Liberman to Cyprus for search-and-rescue deal

Foreign minister will attempt to turn the agreement into a practical arrangement for emergency assistance.

Israeli rescue helicopter 370 (R) (photo credit: Ammar Awad / Reuters)
Israeli rescue helicopter 370 (R)
(photo credit: Ammar Awad / Reuters)
Just two months after Prime Minister Binyamin Netanyahu visited Cyprus, Foreign Minister Avigdor Liberman will visit on Monday to push forward implementation of a recently signed search-and-rescue agreement.
Netanyahu and Cypriot President Demetris Christofias signed the agreement in February, but Israeli officials – recognizing the sensitivity of anything smacking of a security agreement – quickly denied at the time that it had any military significance. Rather, they said the agreement – signed during the first ever visit to Cyprus by an Israeli prime minister – only dealt with assistance the two countries would give one another in a time of crisis.
Cyprus sent a plane and helicopter to help Israel fight the Mount Carmel Forest fire in December 2010, and Israel sent generators to Cyprus after an explosion last year knocked out the country’s main power plant.
Government officials said that Liberman, on his two-day visit, would work to move the search-and-rescue agreement from a paper agreement into something practical on the ground, and also to include other nations in the region, such as Bulgaria, Greece and Romania.
Israel once had a similar agreement with Turkey, but it lapsed as a result of the deteriorating ties between the two countries.
Because of Turkey’s tense relations in the eastern Mediterranean with Israel, Cyprus and Greece, agreements such as these are quite sensitive and raise questions whether they could be the first steps toward a strategic alliance.
A search-and-rescue pact will open the way for air and naval maneuvers in and around Cyprus. Some argue that Cyprus is keen on such an agreement as it explores – much to Turkey’s chagrin and in spite of Ankara’s threats – for gas in its exclusive economic zone.
Netanyahu, during his visit, danced around the question of whether Israel would provide security for the Cypriot gas field, which lies close to Israeli natural-gas deposits.
Israel’s relations with Cyprus, as well as with Greece, sky-rocketed with the sharp deterioration in Israel’s ties with Turkey, although Israeli officials have said the reason for the dramatic change was not only Turkey, but also economic and other mutual interests. Netanyahu has spoken repeatedly in recent months about a regional alliance that includes Israel, Cyprus, Greece, Romania and Bulgaria.

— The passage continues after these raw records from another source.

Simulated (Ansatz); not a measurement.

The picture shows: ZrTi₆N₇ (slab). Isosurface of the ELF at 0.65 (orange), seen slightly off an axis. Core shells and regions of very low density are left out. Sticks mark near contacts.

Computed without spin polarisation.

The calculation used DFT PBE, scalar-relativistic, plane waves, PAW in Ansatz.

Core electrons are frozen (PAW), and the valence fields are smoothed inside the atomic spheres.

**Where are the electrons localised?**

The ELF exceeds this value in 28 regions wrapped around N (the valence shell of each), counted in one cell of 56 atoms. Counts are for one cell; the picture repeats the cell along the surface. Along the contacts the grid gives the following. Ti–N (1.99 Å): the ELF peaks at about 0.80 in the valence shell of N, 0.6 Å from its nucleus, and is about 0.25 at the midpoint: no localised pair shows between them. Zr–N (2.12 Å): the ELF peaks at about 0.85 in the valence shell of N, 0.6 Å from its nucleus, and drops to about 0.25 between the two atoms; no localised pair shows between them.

In addition to meeting Christofias, Liberman – who visited Cyprus last year – is also scheduled to meet Foreign Minister Erato Kozakou-Marcoullis, Industry, Commerce and Tourism Minister Neoklis Sylikiotis, and opposition leader Nicos Anastasiades.
Liberman’s visit comes just 10 weeks before Cyprus takes over the rotating EU presidency on July 1.
Over the last few weeks there have been a number of multi-national maneuvers in the eastern Mediterranean. Israel, the US and Greece held one at the beginning of the month, and France and Cyprus carried out a joint search-and-rescue maneuver in early March.